Priority will be afforded to those production or service processes operated by renewable energy sources, or by the use of textile garments made with recycled materials and via other sustainable manufacturing processes.

Likewise, new homes and public buildings must abide by tougher criteria in economies of use of water, reduced energy consumption, guaranteed heating/cooling comforts and just all-round green efficiency.

In tendering for public works, this law adds weight to those bidders who reduce waste generation during construction or once in operation. Also to those using recycled building materials and waste, or those supporting environmental restoration and the salvaging of rundown spaces, and those who save on the use of natural resources by using materials from sustainable sources or, again, from waste.

Construction

The building trade is one of the sectors most affected by this new law, bringing in structural changes. The details in the ruling outline the principles, criteria and tools for a circular economy in the sector, from the design phase to waste management originating from both public and private works.

Besides the aforementioned requirements for new homes, new developments must lay down water-absorbent paving alongside resources for the recovery and reuse of rainwater and the installation of storm-water detention tanks.

The goal here is to increase the use of recycled and recyclable materials. To this end, measures are included to reduce the production of building waste and to improve its removal. One initiative is that builders pay a guarantee, at municipal level, when obtaining the building permits. The guarantee is refunded once it has been certified that the rubble has been dealt with by an authorised body, thus eliminating the illegal dumping of rubble in roadside ditches and beauty spots.

The law also sets out the penalties for breaking the rules: fines of 30,000-120,000€; temporary shutdowns between three and five years; disqualifications from carrying out the business activity between one and five years, plus emergency sanctions where needed. These are the administrative sanctions that can only be applied if a criminal case is not already open.

Food waste

Another objective of the new law is to reduce food waste, from creation to consumption, in homes and restaurants. Hence the law requires food establishments to provide, free of charge, only at the customer's behest, a biodegradable container with any uneaten food they have bought.

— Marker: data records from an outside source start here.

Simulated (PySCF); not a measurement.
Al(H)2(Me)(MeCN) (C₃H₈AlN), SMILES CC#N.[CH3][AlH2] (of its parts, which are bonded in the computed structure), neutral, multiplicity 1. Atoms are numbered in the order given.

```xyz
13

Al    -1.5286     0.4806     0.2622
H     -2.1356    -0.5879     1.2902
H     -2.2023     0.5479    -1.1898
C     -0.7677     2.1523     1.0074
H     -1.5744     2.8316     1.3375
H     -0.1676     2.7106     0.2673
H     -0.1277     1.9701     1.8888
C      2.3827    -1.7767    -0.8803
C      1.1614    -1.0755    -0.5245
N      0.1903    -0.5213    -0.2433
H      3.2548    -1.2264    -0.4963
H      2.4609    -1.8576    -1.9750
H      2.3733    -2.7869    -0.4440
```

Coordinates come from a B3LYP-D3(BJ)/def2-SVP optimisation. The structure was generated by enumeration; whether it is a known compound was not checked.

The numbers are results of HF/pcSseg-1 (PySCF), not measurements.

Town halls are also authorised to set out bonuses for businesses that work with food banks or similar organisations.

Added to this are the voluntary agreements that promote composting and specific measures to develop bio-industries (as in biodegradable plastics, wood pulp...).

Water

The new law obliges the Junta de Andalucía to generate a more circular attitude towards water management through a fiscal policy that aims to have all the region's key water sources in good condition and adequately protected.

Plastics

By 31 December, 2025, at the latest, a minimum of 65% by weight of all packaging waste from products brought to market should be recycled. In the case of single-use plastics, the targets are 77% by 2025, 90% by 2030. The Junta and town halls must deploy the necessary measures to guarantee a separate collection service of single-use plastics for recycling.

Electronic goods

In addition to discouraging throwing away products before we need to, the law requires companies and other public and private bodies to create a more circular economy for electrical and electronic goods to combat the digital divide.

These entities can provide funds for electronic goods that still have a useful life to be refurbished and delivered, free of charge, to educational and community groups and families with fewer resources.

Importing waste

The image of ships reaching Andalucía's shores filled with hazardous waste to dump in Nerva (mining area in Huelva with a controversial landfill site) or other regional landfill sites will become history thanks to this law. Previously this was not set in stone, so hazardous waste and contaminated soils were transported in from other regions.

A key principle of the circular economy is self-sufficiency within a defined territory. Thus, in general, the entry of hazardous waste and stable, non-reactive, hazardous waste or treated waste from outside Andalucía is now banned.